LAS VEGAS (AP) — Election certification meetings on Friday in Nevada’s two most populous counties were roiled by voting conspiracies while local officials in the state’s rural counties quietly approved election results that favored President-elect Donald Trump.

Friday was the deadline for counties in the battleground state to finalize election results. All 17 counties met the deadline to forward election results for final approval later this month by Democratic Secretary of State of Cisco Aguilar and the Nevada Supreme Court. Losing candidates have until Nov. 20 to request a recount.

Nevada began certifying results Wednesday.

FILE - A voter deposits his voting machine activation card into a box after casting his ballot at a polling site at Henderson City Hall, Nov. 5, 2024, in Henderson, Nev. (Steve Marcus/Las Vegas Sun via AP, File)
FILE - A voter deposits his voting machine activation card into a box after casting his ballot at a polling site at Henderson City Hall, Nov. 5, 2024, in Henderson, Nev. (Steve Marcus/Las Vegas Sun via AP, File)

Trump won Nevada, carrying its 15 rural counties. Officials in those counties unanimously certified Trump’s victory over Vice President Kamala Harris in meetings this week where many of the clerks received praise from county officials for running a smooth election.

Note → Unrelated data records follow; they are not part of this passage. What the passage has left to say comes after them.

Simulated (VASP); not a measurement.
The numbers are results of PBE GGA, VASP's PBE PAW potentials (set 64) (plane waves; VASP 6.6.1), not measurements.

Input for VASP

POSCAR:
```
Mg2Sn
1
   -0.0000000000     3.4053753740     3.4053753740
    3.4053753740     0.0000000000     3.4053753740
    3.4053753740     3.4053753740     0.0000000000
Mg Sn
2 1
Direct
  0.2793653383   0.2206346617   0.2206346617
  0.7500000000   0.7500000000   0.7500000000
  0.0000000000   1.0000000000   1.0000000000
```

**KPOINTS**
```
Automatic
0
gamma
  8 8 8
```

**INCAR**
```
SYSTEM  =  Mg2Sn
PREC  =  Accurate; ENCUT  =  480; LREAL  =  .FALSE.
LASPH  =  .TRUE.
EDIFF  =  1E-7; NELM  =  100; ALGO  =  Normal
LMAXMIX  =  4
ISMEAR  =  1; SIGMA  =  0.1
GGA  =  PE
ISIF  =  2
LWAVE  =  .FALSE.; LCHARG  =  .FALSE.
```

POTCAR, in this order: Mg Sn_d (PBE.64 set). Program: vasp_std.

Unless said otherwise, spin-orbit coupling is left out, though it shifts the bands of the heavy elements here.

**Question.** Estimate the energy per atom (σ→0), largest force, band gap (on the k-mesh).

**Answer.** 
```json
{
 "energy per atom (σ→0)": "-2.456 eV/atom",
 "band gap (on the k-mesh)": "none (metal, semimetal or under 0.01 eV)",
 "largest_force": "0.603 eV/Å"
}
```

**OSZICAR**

But in the two counties where Harris prevailed — Clark, which includes Las Vegas, and Washoe, which includes Reno — meetings resembled the tumultuous certification period four years ago after Trump’s loss to President Joe Biden.

Washoe, Nevada’s swing county, voted 3-1 on Friday to certify its election results after more than two hours of heated public comment that included unsubstantiated claims of unsecure piles of ballots and scanners subject to internet hacking. One woman warned commissioners that “President Trump will be coming for you” if they certified the vote.

Commissioner Jeanne Herman cast the lone dissenting vote on Friday but didn’t provide an explanation. Herman has consistently voted against certifying election results since 2020 and tried unsuccessfully after Trump’s loss that year to overhaul the county’s election processes with a return to paper ballots and hand-counting votes.

Andrew McDonald, Washoe’s deputy registrar of voters, told commissioners that there were no clerical errors that would allow for a decision against certifying the vote.

“No voters were disenfranchised,” McDonald said. “We ran a fair, accurate, secure and transparent election.”

At the same time Friday in southern Nevada, Clark County’s commissioners were also listening to a wide range of voting conspiracies. In the end, the board voted unanimously to certify election results.

The audience in Las Vegas was mostly packed with people urging the board not to certify the election. Some approached the mic with stacks of paper in their hands that they said contained proof the election was rigged, saying it wasn’t believable that Trump and Sam Brown, the Republican candidate for Senate, lost in the county despite Trump’s victory statewide.

Lorena Portillo, the top election official in Clark County, told commissioners they discovered about 1,600 ballots while preparing for Friday’s meeting that had been processed but not counted. The ballots have since been counted and added to the county’s election results, but the additional ballots did not affect the outcome of any race, Portillo said.

The secretary of state’s office was notified immediately, and Portillo said an audit will be completed alongside state election officials.